It just so happens that I’m a member of a local Star Trek fan club, as well as a TCMaker board member. (I am a multi-purpose nerd.) For the past eight years the USS Nokomis has run a party room at CONvergence. Last year the hotel was remodeled, and an 8 foot long, marble-topped desk replaced a (somewhat) easily-removed armoire. Since we can’t get it out of the room, I came up with an idea to make it fit into our Original Series decor — turn it into a control panel.
I recruited fellow Nokomis and TCMaker members Blair and Bob to help put it all together. Blair took my concept and turned it into a set of plans to follow for construction. Blair is an absolute genius at this sort of thing; he knows how to make things light yet sturdy, and easy to assemble. The panel was built to split into two sections, with pins to line the halves up and carriage bolts to hold it together. The assembled halves simply drop on top of the desk, with a lip around the front and sides to hide the marble.
Blair also put together a “Spock viewer” hood. Sadly the knob didn’t survive the workout it got the first night of the con. That’s something we’ll have to fix for next year. At the base of the hood we mounted a digital picture frame, loaded up with a few short movie clips.
Meanwhile, Bob was casting buttons. Lots of buttons. More than 150 tinted resin buttons, using a pair of smallish ice cube trays as molds. Each button had to be sanded on the bottom to flatten them off, so they could be glued onto curved Sintra panels. The Sintra was cut on one of the Hack Factory’s CNC machines. Each button sits over a hole cut through the Sintra and into the main panel surface. Below the panels, a pair of flourescent fixtures shine light through the buttons.
Also meanwhile, I was figuring out how to build the displays. We settled on five displays, one static image and four with blinking lights. Each of the display faces is a sheet of 1/8″ thick bronze-tint acrylic. A mask was cut out of black adhesive vinyl and stuck to the back of each face. Then lighting gels were cut and applied with double-sided tape. Finally the entire panel was covered over with a diffuser sheet.
Behind each display is a box to contain the lights and, for the animated displays, a set of tagboard “eggcrate” dividers. The static display is lit with a set of Ikea Dioder disk lamps. The other four displays are lit with a 50-lamp GE Color Effects light string, threaded across all four displays. Holes drilled in the backing boxes hold each lamp; the tagboard dividers keep each light cell separated from the others. The string is driven by an Arduino Uno.

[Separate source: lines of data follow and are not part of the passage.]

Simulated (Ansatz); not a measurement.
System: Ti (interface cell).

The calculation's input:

The Arduino also scans the bank of 8 switches on the control panel. When a switch is flipped, the Arduino passes its pin number up the serial connection to a Raspberry Pi. A simple Python program on the Pi runs a background sound loop, plus plays sounds as the switches are flipped. (The code was freely adapted from an article on the Make: blog.) A pair of amplified computer speakers was cannibalized and installed inside the panel. Unfortunately the amp wasn’t powerful enough to overcome the con’s background roar — yet another thing to fix for next year.
Even with the weak sound, the panel was a huge hit. It really pulled the room together.
Huge, Constitution-class-sized thanks to my cohorts Blair and Bob for their hard work and prop building talents; to the USS Nokomis members who work hard every year to pull together our party room; and to Twin Cities Maker for the use of tools and build space, and for being generally awesome.